Every calendar starts with empty, open pages, but it’s not too long before the spaces are filled with all the things that keep life busy. What will fill the now-empty pages on your calendar? Will there be any room for God? Will there be enough room for rest and for restoring your energy? Will there be any space to do things that are nurturing and life-giving for you?

When you think of spiritual practices, you might go to reading Scripture or to prayer, but keeping the Sabbath is also a spiritual practice – something that draws us to God and deepens our relationship with the God that loves and sustains us. The Sabbath is actually one of the commandments!

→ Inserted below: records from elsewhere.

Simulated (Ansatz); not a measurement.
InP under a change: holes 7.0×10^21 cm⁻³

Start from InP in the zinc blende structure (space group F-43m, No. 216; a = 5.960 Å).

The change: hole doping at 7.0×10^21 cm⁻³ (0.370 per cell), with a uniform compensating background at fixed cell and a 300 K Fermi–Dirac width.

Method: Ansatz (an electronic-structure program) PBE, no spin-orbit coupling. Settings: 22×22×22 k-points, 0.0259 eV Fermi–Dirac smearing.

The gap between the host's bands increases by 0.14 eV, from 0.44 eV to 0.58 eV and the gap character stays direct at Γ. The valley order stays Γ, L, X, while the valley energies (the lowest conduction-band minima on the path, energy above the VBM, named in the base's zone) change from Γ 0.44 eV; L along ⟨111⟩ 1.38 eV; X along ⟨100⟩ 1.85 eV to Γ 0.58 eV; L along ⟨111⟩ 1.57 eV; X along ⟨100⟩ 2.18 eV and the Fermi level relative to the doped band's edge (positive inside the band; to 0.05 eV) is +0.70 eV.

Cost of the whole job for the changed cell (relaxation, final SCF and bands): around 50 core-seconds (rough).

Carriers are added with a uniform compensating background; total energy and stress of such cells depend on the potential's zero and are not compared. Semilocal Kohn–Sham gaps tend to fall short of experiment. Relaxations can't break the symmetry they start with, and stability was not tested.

Remember the sabbath day, and keep it holy. Six days you shall labor and do all your work. But the seventh day is a sabbath to the LORD your God; you shall not do any work—you, your son or your daughter, your male or female slave, your livestock, or the alien resident in your towns. For in six days the LORD made heaven and earth, the sea, and all that is in them, but rested the seventh day; therefore the LORD blessed the sabbath day and consecrated it. – Exodus 20:8-11

But, it just be might be one of the toughest spiritual practices for us in our busy, multi-tasking, be-productive world. For some of us, thoughts of the Sabbath might bring memories of stores closed on Sunday, an obligation to attend worship, and other things that children find boring. But the Sabbath is really much, much more—much more meaningful and much more fun!

For me, Sabbath is unstructured, open time to spend with God in worship, prayer, reading, journaling or other spiritual practices. It’s also simply time to rest—something God wants deeply for each of our lives. If that time ends up being a nap—I think God is smiling on the nap time. It’s also time to enjoy the things that God has given us that bring us joy, in other words, play! This might be reading a book just for fun, taking a slow walk, enjoying a meal and taking time to actually savor each taste, being alone or being with people who bring us joy (whichever seems right at the time). Whatever the Sabbath contains, it is time set apart in our lives.

While the Bible encourages us to spend one entire day a week as a Sabbath, most of us would find that to be a challenging starting place. If you can’t do an entire day a week, start with a Sabbath hour or a Sabbath morning or one day out of the month. And, it doesn’t have to be Sunday. Your Sabbath may work better at another time of the week. The point is to spend the time doing things that are restorative of your relationship with God and restore you to be the person God intended you to be.

What can you do to get started? A good beginning point might be to write some Sabbath into your calendar. Schedule some time to be “unscheduled” and open to listen and pay attention to God’s movement in your life.

Questions for Reflection
  • What would you do with an extra hour this week? How about an extra morning or afternoon? How does that reflect what God wants in your life? Can you make it happen?
  • What are the things that you want to set aside so that your Sabbath can be a time of rest, time with God, and enjoyment?
  • Schedule a time to experience a Sabbath. If you can’t do a whole day, try for a portion of a day—what is a starting point that would work for you? Or, what are 1-2 Sabbath moments that you could do to remind yourself that you belong to a loving God?